Step by step explanation:

• We know that $PR$ bisects $P$.
• So the angles are equal.

        ∠$QPR=$∠$SPR$      ---$(1)$

• Let the above equation be $(1)$.
• We know that $PR$ bisects $R$.
• So the angle,

        ∠$QRP=$∠$SRP$      ----$(2)$

• Let the above equation be $(2)$.
• The line $PQ$ and $RS$ is parallel to each other.
• So $PR$ is a transversal,
• Thus,

        ∠$QPR=$∠$SRP$        -----$(3)$

• This is because alternate interior angles are equal.
• From equation $(1)$

        ∠$SPR=$∠$SRP$

• In the triangle Δ$PSR$,

        ∠$SPR=$∠$SRP$

• In a triangle equal angle have equal side opposite to them, So,

        $PS=SR$       -----$(4)$

• We know that the opposite side of the rectangle are equal so,

        $PQ=RS\\PS=RQ$

• Therefore from equation $(4)$ we get,

        $PQ=QR=RS=PS$

• Therefore $PQRS$ is a square.
• In the triangles Δ$PQS$ and Δ$SRQ$,
• We know that the sides,

        $PQ=RS$

        $PS=RQ$

• And,

        $SQ=SQ$  ( common in both the triangles)

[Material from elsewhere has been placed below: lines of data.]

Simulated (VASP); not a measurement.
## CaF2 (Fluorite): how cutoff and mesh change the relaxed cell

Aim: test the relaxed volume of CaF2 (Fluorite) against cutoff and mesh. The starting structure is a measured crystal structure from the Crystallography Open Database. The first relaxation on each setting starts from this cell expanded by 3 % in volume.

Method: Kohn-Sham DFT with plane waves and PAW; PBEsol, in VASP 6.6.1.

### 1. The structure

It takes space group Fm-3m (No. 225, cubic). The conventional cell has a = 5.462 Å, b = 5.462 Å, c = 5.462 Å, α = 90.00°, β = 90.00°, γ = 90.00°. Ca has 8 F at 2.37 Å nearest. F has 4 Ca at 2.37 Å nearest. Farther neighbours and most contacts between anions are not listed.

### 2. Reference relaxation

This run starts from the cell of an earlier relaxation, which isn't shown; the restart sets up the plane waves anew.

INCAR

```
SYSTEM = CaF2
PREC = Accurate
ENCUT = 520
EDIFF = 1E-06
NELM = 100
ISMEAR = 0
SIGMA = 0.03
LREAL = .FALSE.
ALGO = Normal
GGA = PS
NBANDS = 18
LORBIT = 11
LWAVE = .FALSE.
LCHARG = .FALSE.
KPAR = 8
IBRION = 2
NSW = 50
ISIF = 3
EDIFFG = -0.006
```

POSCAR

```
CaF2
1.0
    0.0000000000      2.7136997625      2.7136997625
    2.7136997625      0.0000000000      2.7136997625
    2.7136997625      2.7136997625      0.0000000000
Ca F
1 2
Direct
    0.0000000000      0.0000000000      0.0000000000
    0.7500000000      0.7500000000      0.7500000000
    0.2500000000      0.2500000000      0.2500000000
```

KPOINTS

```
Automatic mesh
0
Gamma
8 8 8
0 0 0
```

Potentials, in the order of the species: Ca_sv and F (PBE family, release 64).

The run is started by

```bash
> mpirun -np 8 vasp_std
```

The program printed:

• Therefore triangle Δ$PQS$ is congruent to Δ$SRQ$ by SSS congruence rule.

        Δ$PQS$≅Δ$SRQ$

• Therefore,

        ∠$PQS=$∠$RQS$   (CPCT)

• And,

        ∠$PSQ=$∠$RSQ$   (CPCT)

• Therefore, the diagonal $QS$ bisects ∠$Q$ and ∠$S$.

Final answer:

• Thus $PQRS$ is a square.
• Diagonal $QS$ bisects ∠$Q$ and ∠$S$.